St. John, Chapter 6
Today begins the Gospel of St. John, Chapter 6, the great Eucharistic teaching of Jesus Christ. It is impossible to read this chapter carefully and not be Catholic. Today Jesus feeds 5000 men with five loaves and two fish. Next Sunday he declares himself to be the bread of life. August 12 he will reveal that “the bread that he will give is his flesh for the life of the world. On August 19 Jesus will say five times that “unless a man eat my flesh and drink my blood, he has no life in him, but if he eats my flesh, he will never die;” and finally, on August 26 Jesus will allow most of his disciples to leave him over his insistence on the doctrine of the Eucharist. How many disciples have left his company over this very teaching throughout the centuries? How many find this teaching “too hard to accept,” and so reject the Catholic Church, and reject Christ’s sacraments? And yet the Most Holy Sacrament of the Altar is our very life, our only hope for eternal life.
In a few days I will be leaving this community after 12 years with you. If I have done nothing else, I hope I have been able to provide you with the Holy Eucharist, the one thing necessary for our salvation. The Eucharist, however, will not save us, if we don’t receive it in faith. Jesus will not save us, if we don’t surrender to him in faith. I hope that over the last 12 years, I have been able to walk with you a little farther on the lifelong journey of true faith. I hope that together we have been able to study the Scriptures, and so been able to receive the Sacred Eucharist in purity and faith. That is the only real desire of every priest: the sanctification of his people through Word and Sacrament.

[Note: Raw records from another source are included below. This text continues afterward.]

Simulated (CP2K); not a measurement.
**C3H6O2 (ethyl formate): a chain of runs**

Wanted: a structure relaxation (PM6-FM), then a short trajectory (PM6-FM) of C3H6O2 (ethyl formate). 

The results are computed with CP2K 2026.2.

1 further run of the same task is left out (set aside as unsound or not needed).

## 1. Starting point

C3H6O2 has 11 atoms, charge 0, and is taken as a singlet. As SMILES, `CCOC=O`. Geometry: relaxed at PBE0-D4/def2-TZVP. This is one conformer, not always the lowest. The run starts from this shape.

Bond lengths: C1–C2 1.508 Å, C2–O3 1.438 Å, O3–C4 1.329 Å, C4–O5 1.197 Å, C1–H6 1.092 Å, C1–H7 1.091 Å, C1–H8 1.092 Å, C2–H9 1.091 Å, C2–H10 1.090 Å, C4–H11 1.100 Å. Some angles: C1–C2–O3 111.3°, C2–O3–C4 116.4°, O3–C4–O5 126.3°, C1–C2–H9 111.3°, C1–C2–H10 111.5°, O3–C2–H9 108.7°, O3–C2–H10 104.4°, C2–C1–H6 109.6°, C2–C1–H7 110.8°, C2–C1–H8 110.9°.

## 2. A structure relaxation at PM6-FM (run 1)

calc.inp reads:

Stewardship: Five Loaves and Two Fish
In today’s Gospel, 5000 hungry men, not counting women and children, crowd near to Jesus. Where to get food for all these people? A boy has brought along five loaves and two fish—just enough for his family. Little boy, will you entrust your supper to Jesus, so that he can do a miracle? The boy knows that the food he has is from God anyway, so he gives it back to God: “Stewardship.” He trusts Jesus to provide. And this boy goes down in history as the “efficient cause,” God’s chosen instrument, for the great miracle of the multiplication of loaves. I would like to know your name, little boy. Thank you for offering what you had to God.
The same happens at every Mass. A little boy, or girl, brings up a little bread to the priest. Someone else brings up a flask of wine. We also give a little bit of our financial blessings at the offertory. And hopefully we give this little bit with trust and joy. Let me entrust this to God, that he may multiply it. And from the little bit that we give, God gives us the body, blood, soul, and divinity of His Son. He gives us the means of eternal life, at every Mass.
For what am I grateful as I leave this parish? Most of all, I am grateful for the Mass, our supreme act of thanksgiving. It is only a small thing that we do—giving an hour or two of our time each week, standing with the Lord as he dies for us at Calvary. But in this parish, we do it with great love. I can see it on the faces of the altar servers, in the tenderness with which folks receive Holy Communion, in peoples’ rapt attention during the Scriptures and the Consecration. I can see it in the folks who prepare for the Mass, and sing the Mass, who read the Scriptures at Mass, those who come day and night to our adoration chapel, and to confession, and in those who feed the poor, who teach our children the Gospel, and who give themselves in 95 different apostolates at this parish. Let us “live in a manner worthy of the call we have received,” as St. Paul says in our second reading: with all humility, gentleness, patience, bearing with one another, striving to preserve unity. Not big things; just small things done with great love.
I leave you in the hands of our Lady, where I began 12 years ago. The first act I did as your new pastor was to consecrate this parish to Our Blessed Mother. She will teach us the way of humility and gentleness. Let us turn to her in every difficult moment, and she will show us her Son, Jesus Christ.